Editor's note: Ye Xiaowen, 26, works in the human resource department of NEC Corp in Tianjin. She is a self-described cell phone addict.
I got my first cell phone in middle school, when I was at a boarding school in Tianjin. It was the first time I had lived apart from my family and my father bought me the bricklike device so I could chat with him for a little bit every day. Later that year, I got a better phone and passed my first one on to my mother.
That was some 12 years ago.
Now, I have almost 20 used cell phones in the bottom of a drawer or scattered around my apartment. Getting rid of any of them is a chore.

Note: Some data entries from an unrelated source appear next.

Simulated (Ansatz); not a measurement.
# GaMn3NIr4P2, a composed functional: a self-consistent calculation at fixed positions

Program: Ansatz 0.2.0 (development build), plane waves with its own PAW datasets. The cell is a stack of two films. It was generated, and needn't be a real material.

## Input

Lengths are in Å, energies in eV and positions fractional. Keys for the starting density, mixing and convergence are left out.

For me, cell phones are far more than communication devices that can be used to make calls and send text messages. They also have MP3 players, e-books, cameras and other things you can use to kill time while waiting for a bus. I sometimes sit on a couch and play with my cell phone for hours, and it has already become an indispensable part of my life.
I usually decide it's time to get rid of an old phone when a new one with features that I can't resist has been released.
Some of the phones I've discarded have gone to my mom or other relatives. Most of the others get left lying about wherever I have space for them.
I'll keep holding onto them. They may be old but they still work - and they've been with me for so long.
I won't sell them on the secondhand market either. I keep a lot of personal information, contact information, pictures and files on the phones and don't want that to be released.
Even now, I'm thinking about getting a new one. The device I have in mind is such a stunner that I feel almost compelled to make it mine. I say this even as some of my old favorites sit piled up high on the shelves, collecting dust.
Ye Xiaowen was talking to China Daily reporter Zheng Xin.